J.C. Penney’s Black Friday Strategy? Better Tech to Avoid Out-Of-Stock Disappointment
Ordering four times as many boots for the holiday season as last year may seem like an odd strategy for a major retailer that wants to outmaneuver the competition.
But that’s exactly what J.C. Penney (JCP) did heading into the Black Friday period and through the Christmas season, as it looks to avoid a repeat of last year’s woes. In 2014, the department store left a lot of sales on the table when it was out of stock of key items customers had been snapping up during the busiest shopping period.
Penney Chief Executive Marvin Ellison told Fortune in an interview on Friday that the strategy was paying off.
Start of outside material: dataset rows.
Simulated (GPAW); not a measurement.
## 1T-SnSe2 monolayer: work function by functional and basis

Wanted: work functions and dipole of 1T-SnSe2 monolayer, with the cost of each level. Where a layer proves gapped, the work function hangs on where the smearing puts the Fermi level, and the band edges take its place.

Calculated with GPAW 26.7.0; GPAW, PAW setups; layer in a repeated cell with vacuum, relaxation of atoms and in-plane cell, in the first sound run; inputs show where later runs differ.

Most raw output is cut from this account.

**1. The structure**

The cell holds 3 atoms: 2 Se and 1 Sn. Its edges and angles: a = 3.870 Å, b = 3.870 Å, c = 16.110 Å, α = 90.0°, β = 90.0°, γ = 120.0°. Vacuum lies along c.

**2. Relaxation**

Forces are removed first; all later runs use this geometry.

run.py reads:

“We’re off to a good start,” he said of Thanksgiving and early Black Friday business. “We had customers in line early, which is always a good sign. And we had strong sales in store and strong sales online.”
Ellison, who took the reins as CEO in August after 10 months as president, has made it his top priority to improve the “science of retail” at Penney, meaning improving its internal tech and e-commerce operations. The “art,” on the other hand, consists primarily of merchandising.
Last year, as Penney was still recovering from its failed attempt to get hipper under former CEO Ron Johnson, the retailer’s website was still in a shambles. That was a major handicap for Penney, given the increasing importance of integrating between online and in-store retail operations.
The retailer is paying a price for its late response to retail tech trends. While Macy’s (M) and Kohl’s (KSS) can offer shoppers the option to place an order online then go to a store to pick up their purchases that day, Penney is offering that service at only a handful of stores, though it will roll it out across all stores next year.
It’s easy to see why Ellison has made tech his top priority: Adobe said that e-commerce sales rose 19% between Thanksgiving and Saturday, reflecting how aggressive everyone, from Macy’s to Walmart (WMT) to Target , has been about online sales in their fight with Amazon.com (AMZN).
“The interplay is important, because if I go back to just a year ago on Thanksgiving weekend, we did not have a strong online presence. We had functionality issues and we didn’t have the depth of assortment that we really wanted,” Ellison said. In the past year, Penney has worked hard to improve the jcp.com’s performance, upgrading its mobile app, among other efforts.
Last year, after a successful Black Friday weekend, many Penney stores were out of stock through Christmas in key items like boots, small kitchen appliances, sheets, towels, and some consumer electronics, leaving the retailer flatfooted during the most important quarter of the year.
So this year, Penney purchased four times more units of a pair of $19.99 boots than it did last year, among other big investments in beefing up its inventory. This will be key to sustaining Penney’s sales pace. Last quarter, the retailer handily outpaced Macy’s and Kohl’s with comparable sales growth of 6.4%.
“For December, we’ll keep the momentum going because we’ll have depth of inventory,” Ellison said. “We will have items to sell. It sounds very basic, but I’m telling you it was a huge miss for us last year.”